The tragedy of the Granite Mountain Hotshots has renewed attention to the dwindling federal resources to fight a growing number of forest fires, even though an independent investigation found no one to blame in the deaths of 19 Arizona wildland firefighters last June.
It will never be known if greater availability of large airtankers contracted by the U.S. Forest Service would have saved their lives, but the tragedy put on public display a system where incident commanders overseeing even large fires have to beg for planes to drop retardant.
When the commanders in Yarnell, Ariz. asked for six large airtankers to drop retardant onto the fire from the afternoon into evening -- the period when it then intensified and swept over the hotshots -- the federal response was, "Unable to fill at this time."
After months of speculation about how the hotshot crew got killed in the Yarnell mountain blaze on June 30, a multi-agency investigation reported on Saturday that the elite team simply ran out of luck in the face of extraordinary forces of nature.
Nobody screwed up, the independent investigation concluded.
"The team found no indication of negligence, reckless actions, or violations of policy or protocol" by the wildland firefighters or their on-scene supervisors, the report said.
The firefighters' deaths in 2,000-degree heat was a horrifying tragedy with nothing to blame but the weather and no one to hold liable -- known as an "act of God" in the law.
An ABC News investigation this month found that even as wildfires have been getting worse over the past decade of drought in the western U.S., the U.S. Forest Service fleet of large airtankers that drop retardant has shrunk 75 percent without any approved plan for replacing aged aircraft that have crashed, been grounded or plagued with mechanical problems.

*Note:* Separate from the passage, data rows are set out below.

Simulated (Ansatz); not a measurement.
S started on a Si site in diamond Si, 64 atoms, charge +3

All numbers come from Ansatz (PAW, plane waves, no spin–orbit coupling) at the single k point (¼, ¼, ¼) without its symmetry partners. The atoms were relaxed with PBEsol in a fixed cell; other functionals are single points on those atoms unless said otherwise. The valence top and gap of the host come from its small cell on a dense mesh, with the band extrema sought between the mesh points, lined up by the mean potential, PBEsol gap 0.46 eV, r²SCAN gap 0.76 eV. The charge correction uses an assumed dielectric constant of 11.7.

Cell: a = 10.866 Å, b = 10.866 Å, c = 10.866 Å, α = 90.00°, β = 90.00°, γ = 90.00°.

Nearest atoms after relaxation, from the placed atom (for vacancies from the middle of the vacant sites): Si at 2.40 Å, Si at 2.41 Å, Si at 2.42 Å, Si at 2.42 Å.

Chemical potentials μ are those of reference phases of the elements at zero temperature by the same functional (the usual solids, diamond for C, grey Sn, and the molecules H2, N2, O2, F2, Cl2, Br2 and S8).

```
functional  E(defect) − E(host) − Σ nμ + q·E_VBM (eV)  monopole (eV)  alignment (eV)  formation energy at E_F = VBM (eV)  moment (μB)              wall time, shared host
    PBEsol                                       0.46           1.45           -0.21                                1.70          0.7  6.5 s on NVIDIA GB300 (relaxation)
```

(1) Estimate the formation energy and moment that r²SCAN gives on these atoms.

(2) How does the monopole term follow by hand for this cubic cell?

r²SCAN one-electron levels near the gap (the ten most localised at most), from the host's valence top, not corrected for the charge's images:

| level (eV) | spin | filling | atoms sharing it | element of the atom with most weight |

The Arizona investigators found that most of the Forest Service's Korean War-vintage fleet of nine "large airtankers" were summoned by state officials that afternoon to drop retardant around the tiny town of Yarnell, but were denied by the federally-operated National Interagency Coordination Center.
Demand from other fires throughout the West was too high for all but one of the half-dozen Forest Service planes state officials requested to continue dropping retardant beyond the morning on the growing Yarnell fire 30 miles south of Prescott.
And, as first reported by ABC News, the investigation team found that the lone plane flying toward Yarnell as the hotshots called for help – Tanker 43, a P2V retired sub hunter owned by Neptune Aviation – suddenly "suffered a left reciprocal piston engine mechanical failure that forced them to jettison their retardant load and return to the base of departure."
Arizona Forestry Division spokesman Jim Paxon and Prescott Fire Wildland Division Chief Darryl Willis, who oversaw the Granite Mountain Hotshots, told ABC News in July that they believed the 1950s era airtanker might have helped save the crew had it arrived in Yarnell.
The fire was unusual in that it suddenly changed direction around 4:30 pm, with 50 mph winds shooting 70-foot flames horizontally across Yarnell Hill driven and racing across the ground faster than a man could outrun it.